Saturday, September 20, 2025

What to make of the dishonest steward?

Readings: Amos 8:4-7; Psalm 113:1-2.4-8; 1 Timothy 2:1-8; Luke 16:1-13

The parable of the unjust steward is one of Saint Luke's trickier passages. In the end, did the steward who was fired for squandering his master's wealth do right by his master or not? More precisely, did he do right at all? Drilling down, does he in anyway give us an example to emulate? After all, a 50% or even a 20% discount is pretty steep to settle duly incurred debts, even in a barter economy.

The reading I proposing below cuts against the grain more than a bit. It's interesting to engage in this kind of re-reading when it comes to ambiguous passages of Sacred Scripture. Admittedly, what follows is more of a theological reading than a strictly exegetical one.

It seems to me that the ambiguity of this passage arises from the figure of the master who had fired his steward for not acting shrewdly but expresses his pleasure after the same steward settles accounts with two of the master's debtors. How much does the master know about the details of these deals? There is nothing cut-and-dry about this pericope.

Nonetheless, the steward was commended by the same master who fired him for acting prudently in the settling the master's debts prior to his dismissal. This despite the fact that the steward was clearly acting in his own best interests, not necessarily those of his master. By giving big discounts to his soon-to-be former master's debtors, he hoped to procure employment or at least garner favor with these debtors.

This leaves open the question as to whether the master on whose behalf he was acting truly understood what this shady guy was really up to. It also leaves open the question about whether this dishonest man secured subsequent employment. I mean, who would hire a guy like that? Perhaps he wound up begging or digging ditches after all!

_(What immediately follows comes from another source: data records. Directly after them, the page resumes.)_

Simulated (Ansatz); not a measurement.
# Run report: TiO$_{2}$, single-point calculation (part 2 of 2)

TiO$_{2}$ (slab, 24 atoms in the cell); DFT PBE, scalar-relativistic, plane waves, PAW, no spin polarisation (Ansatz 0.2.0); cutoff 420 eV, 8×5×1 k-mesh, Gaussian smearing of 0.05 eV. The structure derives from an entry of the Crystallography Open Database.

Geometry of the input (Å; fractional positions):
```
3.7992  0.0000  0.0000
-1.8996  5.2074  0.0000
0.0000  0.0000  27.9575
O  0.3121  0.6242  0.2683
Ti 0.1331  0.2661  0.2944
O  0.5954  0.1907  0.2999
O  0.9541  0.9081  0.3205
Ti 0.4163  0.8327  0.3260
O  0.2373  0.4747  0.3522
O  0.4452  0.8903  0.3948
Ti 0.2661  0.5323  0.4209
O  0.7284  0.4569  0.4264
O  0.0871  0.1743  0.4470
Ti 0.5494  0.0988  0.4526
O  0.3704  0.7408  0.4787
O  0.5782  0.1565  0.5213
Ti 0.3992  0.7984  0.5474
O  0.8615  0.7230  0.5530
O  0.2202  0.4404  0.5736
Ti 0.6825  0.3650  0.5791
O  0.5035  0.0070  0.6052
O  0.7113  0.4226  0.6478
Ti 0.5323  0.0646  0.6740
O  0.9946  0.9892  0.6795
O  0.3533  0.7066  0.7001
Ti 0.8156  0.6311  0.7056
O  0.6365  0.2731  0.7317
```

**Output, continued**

It doesn't seem to me that Jesus is encouraging his followers to act like this steward, even in worldly matters. Christians don't tout being wily, conniving, dishonest, and self-serving. Rather, the Lord encourages trustworthiness even in worldly affairs: "If, therefore, you are not trustworthy with dishonest wealth, who will trust you with true wealth?" (Luke 16:11). It seems pretty clear that the steward served mammon while trying to make it look like he was serving his master. In this parable, the master is not directly analagous to God but I'll get to that in a moment.



Dishonest wealth, that is, worldly wealth, will fail you. If not before, it will fail you at death. Why? Because, as the tired cliche puts it, "You can't take it with you." But you can take with you honesty and trustworthiness. Living sub specie aeternitatis should enable the Christian to see that while being dishonest might pay now, it doesn't in the end. As the witness of many righteous people demonstrates, it is possible to serve God even when handling mammon, which we all must do to some extent.

Jesus' observation that worldly people are more adept at worldly affairs than His followers are is not an obvious exhortation to act like them either in worldy matters or matters pertaining to eternal life. Therefore, it is not an argument that undercuts what I am asserting, even if it is the tired way people have heard it preached about. It could just as easily mean the opposite.

Besides, wouldn't an exhortation to act like the shady steward be out of joint with the other teachings on money and wealth that we find in the Gospel According to Saint Luke, not mention the overall tone and tenor of Jesus' teaching on these matters? Do ends justify means? There is a lot at stake in this morally.

A two-verse extension of our reading from Luke, I think, helps us see things more clearly. As a result of the teaching set forth in our Gospel, money-loving Pharisees, Luke writes, "sneered" at Jesus. He responds to their sneering by saying, "You justify yourselves in the sight of others, but God knows your hearts; for what is of human esteem is an abomination in the sight of God" (Luke 16:15). I think it a legitimate exegetical move to read back and assert something like, "While the master may not have been aware of the details of the deals his dishonest steward was cutting, you can't fool God."

That is my take and I am sticking to it. I think my take is also reinforced by the Old Testament reading from the Book of the Prophet Amos. Bear in mind that for the Sunday readings during Ordinary Time, the Church makes a great effort to harmonize the Gospel and Old Testament reading. The dishonest steward bears a remarkable resemblance to those the prophet lambasts. The main difference being, those Amos righteously castigates defraud the poor, while the steward defrauds his seemingly wealthy master.

Maybe we can harmonize this difference by saying that by being dishonest, defrauding, and finanically abusing others, especially the poor, we betray our master; God, to whom belongs everything that is. Yet, in His unfathomable goodness, the only begotton Son of the Father, as our reading from 1 Timothy reminds us, "gave himself as ransom for all" (1 Timothy 2:6). Because of this, even dishonest stewards can have hope.